The first video was shot in Cocoa, Florida, where a group of teens witnessed a man drowning, chose to record the event and jeer him instead of helping in any way. The second video was a live stream from an 18-year-old’s Instagram account. While streaming, she was driving drunk. She lost control of the car and the accident resulted in the death of her 14-year-old sister. But she kept streaming, saying that her sister was dead and she was probably going to jail. The news story reporting the incident quoted the young woman as saying, “I killed my sister and I don’t care.”
These two shocking and heartbreaking stories confirm that it’s natural to want to share stories. It’s a basic human need as our human nature urges us to communicate. Pope Francis says that to communicate means to share. In the desire to share via social media, the teens involved in these stories made a choice to record and post rather than act responsibly with horrific consequences. The Catholic Church says that human life is sacred and that the dignity of the human person is the foundation of a moral vision for society.

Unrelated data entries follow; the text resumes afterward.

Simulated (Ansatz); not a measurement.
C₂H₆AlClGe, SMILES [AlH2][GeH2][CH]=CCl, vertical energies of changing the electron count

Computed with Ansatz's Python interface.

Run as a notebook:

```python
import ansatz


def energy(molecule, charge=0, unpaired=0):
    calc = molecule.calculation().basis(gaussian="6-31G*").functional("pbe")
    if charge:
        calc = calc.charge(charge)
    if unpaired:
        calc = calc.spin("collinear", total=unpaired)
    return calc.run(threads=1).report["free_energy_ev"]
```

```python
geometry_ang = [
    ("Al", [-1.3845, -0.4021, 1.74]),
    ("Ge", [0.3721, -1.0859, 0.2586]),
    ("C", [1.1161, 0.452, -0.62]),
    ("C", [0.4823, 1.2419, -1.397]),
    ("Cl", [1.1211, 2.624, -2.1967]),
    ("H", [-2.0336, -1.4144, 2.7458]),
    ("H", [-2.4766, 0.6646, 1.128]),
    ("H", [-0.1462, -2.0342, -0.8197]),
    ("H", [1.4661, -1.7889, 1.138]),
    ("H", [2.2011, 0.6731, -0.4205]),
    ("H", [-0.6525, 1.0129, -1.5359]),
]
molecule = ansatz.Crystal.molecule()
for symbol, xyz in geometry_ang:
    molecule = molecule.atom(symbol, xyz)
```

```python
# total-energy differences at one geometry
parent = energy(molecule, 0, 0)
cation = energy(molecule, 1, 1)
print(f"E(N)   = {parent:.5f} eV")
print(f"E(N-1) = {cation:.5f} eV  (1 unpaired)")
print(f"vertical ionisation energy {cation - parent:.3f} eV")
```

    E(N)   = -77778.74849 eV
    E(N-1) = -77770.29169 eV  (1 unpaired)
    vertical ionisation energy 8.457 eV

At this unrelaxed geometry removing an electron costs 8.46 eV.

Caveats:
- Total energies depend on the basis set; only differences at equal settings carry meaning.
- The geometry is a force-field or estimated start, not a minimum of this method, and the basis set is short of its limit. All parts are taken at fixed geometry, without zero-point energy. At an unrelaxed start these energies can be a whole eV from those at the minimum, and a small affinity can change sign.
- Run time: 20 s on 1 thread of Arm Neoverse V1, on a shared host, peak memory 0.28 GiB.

We are all called to be people who live this vision of human dignity, which is at the heart of all human communication, through concrete actions. In regards to social media, we need to take responsibility for the choices we make, what we choose record or photograph, what we choose to post and share with the world. It also means considering the potential consequences of anything we choose to post on other people. Here’s something that might help, especially for adults teaching children. It’s called the T.H.I.N.K. strategy.
In order to be responsible and mindful when we interact on social media, we need to T.H.I.N.K. before we post. In other words, we ask five questions before, during and after we create and share on social media. These questions cause us to think and can help us to make responsible choices when we engage with others via social media. The questions are: is what I am about to create, share or post 1) True? 2) Helpful? 3) Inspiring? 4) Necessary? and 5) Kind? If you can answer “yes” to all the questions, then go ahead and post. If the answer to any question is “no,” you may need to consider that not posting might be the best action.
In the 2014 World Communications Day Message, Pope Francis commented on how true communication needs to be of service to the culture of encounter. He says, “It is not enough to be passersby on the digital highways, simply “connected”; connections need to grow into true encounters. We cannot live apart, closed in on ourselves. We need to love and to be loved. We need tenderness....The digital world can be an environment rich in humanity; a network not of wires but of people.”
Sometimes, the negative and hateful words and actions we hear about in our media culture can lead us to wonder about the world in which we live. If we want to change that world, we begin by modeling responsible and mindful behavior in our own social media interactions. By doing so, we empower the young to do the same. Before you watch, listen, create, or post, always ask the five T.H.I.N.K. questions. Each time you do, you have the opportunity to build bridges and enrich society.